BetterThanTomorrow / calva

Clojure & ClojureScript Interactive Programming for VS Code
https://marketplace.visualstudio.com/items?itemName=betterthantomorrow.calva
Other
1.68k stars 217 forks source link

Scanner test error #1974

Open bpringe opened 1 year ago

bpringe commented 1 year ago

The CI run where the failure happened: https://app.circleci.com/pipelines/github/BetterThanTomorrow/calva/5816/workflows/f07dd6cc-9ae0-4911-b1e6-8a32ae66eee2/jobs/26931

image

There was also another failure that appears to show the expected output equaling the actual, but I suspect maybe there's some unseen difference. Maybe a change to how input for the tests is generated is warranted? I don't know if it's easy to find what went wrong there though in order to make the change.

image

PEZ commented 1 year ago

Thanks!

It should be pretty easy to reproduce this. What I tend to do is create a non-property test with the input that the generator has found. Just looking at such a test can help in determining if it is the generator that should be tweaked or if we should handle the input. It is most often the latter.

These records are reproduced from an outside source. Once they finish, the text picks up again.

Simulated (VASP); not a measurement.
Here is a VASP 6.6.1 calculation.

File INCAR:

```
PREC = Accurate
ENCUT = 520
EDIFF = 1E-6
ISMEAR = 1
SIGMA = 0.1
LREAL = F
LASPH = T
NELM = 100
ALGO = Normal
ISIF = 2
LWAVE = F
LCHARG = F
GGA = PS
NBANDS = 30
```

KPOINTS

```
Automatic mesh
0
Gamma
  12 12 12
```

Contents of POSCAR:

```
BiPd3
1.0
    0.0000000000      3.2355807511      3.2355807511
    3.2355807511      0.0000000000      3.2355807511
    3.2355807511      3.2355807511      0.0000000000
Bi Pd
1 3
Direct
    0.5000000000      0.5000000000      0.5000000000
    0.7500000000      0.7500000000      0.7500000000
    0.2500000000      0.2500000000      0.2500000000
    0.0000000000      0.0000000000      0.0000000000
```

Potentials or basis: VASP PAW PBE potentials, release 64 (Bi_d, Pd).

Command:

In this case it is tokenizes literal unicode characters that exposes an issue with some input:

  1) Scanner
       simple
         tokenizes literal characters
           tokenizes literal unicode characters:
     Property failed after 1 tests
{ seed: -2050306983, path: "0:13", endOnFailure: true }
Counterexample: ["\\
"]
Shrunk 1 time(s)
Got error: Error: expect(received).toBe(expected) // Object.is equality

We have both the seed and the counterexample. In this case there is some funny character at the end here that is not visible to the eye in the output, but if I copy it and paste it in the terminal it is pasted looking like a space character:

image

But looks like so when pasted here:

bash-3.2$ echo -n '\\
' | od -h
0000000      5c5c    80e2    00a8
0000005
bash-3.2$

In contrast here is with just two backslashes:

image
bash-3.2$ echo -n '\\' | od -h
0000000      5c5c
0000002

My guess is that if we would paste this counter example in a Clojure file, Calva might lock up completely, or just start to behave really funny around it. We have a catch-all in the scanner that should handle this, but it obviously fails when it is escaped with one (or maybe it takes two) backslashes. This is bad of course, but these days VS Code helps in highlighting funny unicode characters so the user should at least get a clue.